Data Science and Statistics Books I love

I’ve been on a bit of a learning binge recently and I’ve found that probably the most difficult thing when trying to learn something new is to find a resource that works for you. The second most difficult thing is to then actually stick with it and not get distracted by all those other amazing books and courses out there!

Everyone’s learning path is different, so this isn’t one of those clickbaity articles with a list of “The Best Statistics and Data Science Books Everyone Must Read”. Find the resources that are right for you! I just want to give a shout-out to some of the books I’ve loved that have really helped me learn some pretty cool stuff.

In no particular order, here are some of my favourite books for learning statistics and data science.

R for Data Science

Hadley Wickham, Garret Grolemund

If I were to get started with R today, I would like to think I’d use R for Data Science to learn how to analyse and visualise my data.

This book is a great introduction to the tidyverse, a collection of R packages for data analysis and visualisation with the same underlying design philosophy and grammar.

The book is freely availabe online, although you can of course also buy a hard copy. Another thing that’s great about this resource is the community that comes with it. You can join an online learning community to improve your R skills with other learners.

There is no better way than learning R than by actually using it. When I first started, I didn’t actually have any data yet! I think I spent weeks trying to remember how to read in a data file. The @R4DScommunity posts a new data set every week for people to practice their data wrangling and visualisation skills (check out #Tidy Tuesday).

Statistical Rethinking

Richard McElreath

Getting to grips with Bayesian statistics had been on my to do list for a while and I explored different resources before finally landing on this fantastic book after several people (rightfully) recommended it to me. I think Statistical Rethinking is probably one of the best statistics books I have ever read!

I can highly recommend reading this book as part of Richard McElreaths’s Statistical Rethinking course, which is freely available on YouTube.

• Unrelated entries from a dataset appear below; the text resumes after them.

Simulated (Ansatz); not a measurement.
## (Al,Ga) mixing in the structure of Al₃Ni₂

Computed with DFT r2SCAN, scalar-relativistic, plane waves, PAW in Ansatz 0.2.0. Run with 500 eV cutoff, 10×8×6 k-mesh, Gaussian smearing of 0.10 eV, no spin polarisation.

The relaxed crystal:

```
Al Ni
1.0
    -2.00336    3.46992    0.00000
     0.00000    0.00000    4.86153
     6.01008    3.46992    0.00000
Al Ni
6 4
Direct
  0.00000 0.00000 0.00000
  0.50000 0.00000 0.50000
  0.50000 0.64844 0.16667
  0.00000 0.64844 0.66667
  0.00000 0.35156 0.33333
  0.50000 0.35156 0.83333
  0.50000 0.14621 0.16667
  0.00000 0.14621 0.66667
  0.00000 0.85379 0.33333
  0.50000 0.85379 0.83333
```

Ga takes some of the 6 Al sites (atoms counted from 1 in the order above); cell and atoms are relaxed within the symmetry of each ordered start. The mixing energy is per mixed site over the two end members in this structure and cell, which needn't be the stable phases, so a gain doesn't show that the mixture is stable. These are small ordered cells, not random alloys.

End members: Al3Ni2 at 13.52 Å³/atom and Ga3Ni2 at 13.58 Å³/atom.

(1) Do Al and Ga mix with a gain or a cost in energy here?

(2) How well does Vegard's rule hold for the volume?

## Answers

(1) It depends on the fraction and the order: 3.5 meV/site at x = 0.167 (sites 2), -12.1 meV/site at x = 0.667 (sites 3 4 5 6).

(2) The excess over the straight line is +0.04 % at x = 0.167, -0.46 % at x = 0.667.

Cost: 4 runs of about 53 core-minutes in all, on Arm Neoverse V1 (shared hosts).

The book, and course, are so much more than just an introduction to Bayesian statistics. I learnt a lot about model building and causal inference. Even if you don’t much care for Bayesian statistics, Statistical Rethinking is worth a read and/or watch. True to the book’s name, it really made me rethink things.

The course materials, including weekly homework assignments, are available on GitHub and are a great way to put the things you learn into practice. And if R isn’t your cup of tea, the book has been translated into other programming languages too!

An Introduction to Statistical Learning

Gareth James, Daniela Witten, Trevor Hastie, Robert Tibshirani

This book is another gem! An Introduction to Statistical Learning provides a great theoretical and practical introduction to machine learning and is freely available online. The book largely focuses on supervised learning methods such as regression and classification, but also has a chapter on unsupervised learning .

For me, the book really demystified “machine learning”. It took my regression analysis to the next level by introducing me to concepts such as cross-validation and shrinkage, and giving me the tools to apply this in my own research by providing the necessary R code. However, I think what stuck with me most was the notion of the trade-off between prediction accuracy and model interpretability.

The book is largely based on another amazing book, The Elements of Statistical Learning: Data Mining, Inference, and Prediction, by Trevor Hastie, Robert Tibshirani, and Jerome Friedman. This book is definitely a lot more technical though, so I tend to dip in and out and use it more as a reference.